- During a rather critical scene halfway into Robert Altman's The Player, a closing door briefly reflects an image of the camera crew. Normally I'd chalk that sort of thing up to carelessness, but in this case I feel certain it was quite the opposite. After all, this is a film that begins with the snap of a director's clipboard followed by an eight-minute tracking shot in which two characters discuss the beginning of Touch of Evil. It's also a film that features more cameo appearances than any other film I've seen, with the possible exception of It's a Mad, Mad, Mad, Mad World. In short, The Player is a Hollywood movie about making Hollywood movies, a process for which it clearly doesn't have much respect.

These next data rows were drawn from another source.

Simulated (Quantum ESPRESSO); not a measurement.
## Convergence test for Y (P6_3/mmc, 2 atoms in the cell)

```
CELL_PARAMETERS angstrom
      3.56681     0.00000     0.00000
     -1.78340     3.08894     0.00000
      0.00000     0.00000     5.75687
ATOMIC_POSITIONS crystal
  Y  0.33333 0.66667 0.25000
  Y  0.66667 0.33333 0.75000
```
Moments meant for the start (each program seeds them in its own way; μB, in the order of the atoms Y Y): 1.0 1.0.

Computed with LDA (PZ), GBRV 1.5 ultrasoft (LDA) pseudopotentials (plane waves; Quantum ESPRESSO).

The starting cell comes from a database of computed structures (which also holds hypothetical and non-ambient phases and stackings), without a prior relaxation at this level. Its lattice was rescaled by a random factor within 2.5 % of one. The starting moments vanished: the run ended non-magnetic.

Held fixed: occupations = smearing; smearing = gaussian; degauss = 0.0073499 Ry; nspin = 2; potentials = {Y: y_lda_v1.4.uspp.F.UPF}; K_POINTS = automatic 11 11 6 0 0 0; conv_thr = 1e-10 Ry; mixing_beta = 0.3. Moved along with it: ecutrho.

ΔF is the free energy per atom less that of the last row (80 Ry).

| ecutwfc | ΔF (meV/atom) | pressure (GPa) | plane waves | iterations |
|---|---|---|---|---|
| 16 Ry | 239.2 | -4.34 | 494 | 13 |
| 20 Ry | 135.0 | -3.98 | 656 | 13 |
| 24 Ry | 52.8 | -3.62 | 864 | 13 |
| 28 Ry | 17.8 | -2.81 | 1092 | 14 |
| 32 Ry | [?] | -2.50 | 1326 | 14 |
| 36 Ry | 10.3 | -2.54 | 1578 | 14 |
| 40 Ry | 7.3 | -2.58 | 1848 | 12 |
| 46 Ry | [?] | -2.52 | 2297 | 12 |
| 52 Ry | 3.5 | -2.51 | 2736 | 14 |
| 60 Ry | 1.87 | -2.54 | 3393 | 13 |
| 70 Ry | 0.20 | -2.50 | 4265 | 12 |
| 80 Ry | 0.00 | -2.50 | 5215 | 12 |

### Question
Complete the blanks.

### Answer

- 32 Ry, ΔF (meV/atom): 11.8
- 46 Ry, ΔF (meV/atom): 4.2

- At the center of events is Griffin Mill (Tim Robbins), a smarmy studio VP who has the admittedly onerous job of screening film pitches, like the memorable one Buck Henry makes for a completely unnecessary sequel to The Graduate. An average day for Griffin involves unstimulating meetings with his boss (Brion James), editing scripts with his lover (Cynthia Stevenson), schmoozing with studio bigwigs, and, above all, watching his back. You see, Griffin is the kind of guy who makes a lot of enemies. Stars like Malcolm McDowell and Burt Reynolds just plain dislike the guy while up-and-comer studio exec Larry Levy (Peter Gallagher) wants Griffin's job. It's the writers, however, who really hate him because he never calls most of them back. Maybe it's one of them who's been sending Griffin death threats that sound like they could have come from one of the studio's own b-pictures.
- As Griffin grows increasingly paranoid, he begins to investigate possible suspects. In a scene that a hack producer might describe as Rear Window meets Annie Hall, Griffin falls in love with the charmingly eccentric and distinctly non-Icelandic artist June Gudmundsdottir (Greta Scacchi), who happens to live with the lead suspect, a acerbic writer named Kehane (Vincent D'Onofrio). Later that same night, Griffin's confrontation with Kehane (after a showing of The Bicycle Thief, naturally) goes horribly wrong, and Kehane ends up dead. Now, a Pasadena detective (Whoopi Goldberg) and the gruff studio security manager (Fred Ward) are starting to suspect Griffin, and the dragnet closes around him. And what on Earth is Lyle Lovett doing slinking around, anyway? Can Griffin's story possibly have a happy ending?
- Occupying a world where Hollywood posters adorn the walls like icons in an Orthodox Church, The Player proudly deploys one of the more potent mixes of satire and comedy ever to be applied to Hollywood. While it isn't a perfect film, it is a more pleasant pill to swallow than the previous year's thematically similar Barton Fink and is directed with all of Altman's usual skill. It is also, above all, supremely entertaining. In this respect, it takes after its own film-within-a-film, Habeas Corpus, in which the disturbing vision of the filmmakers (Dean Stockwell and Richard E. Grant ) is replaced by Bruce Willis gunning down a gas chamber window to rescue Julia Roberts as Peter Falk and Susan Sarandon watch on. It's no Ghost meets The Manchurian Candidate, but then what is?
- I couldn't possibly mention all of the cameos or inside jokes. Let's just all go to Wikipedia to find that list. My favorite gag, however, is probably when Griffin gets a call from Joe Gillis.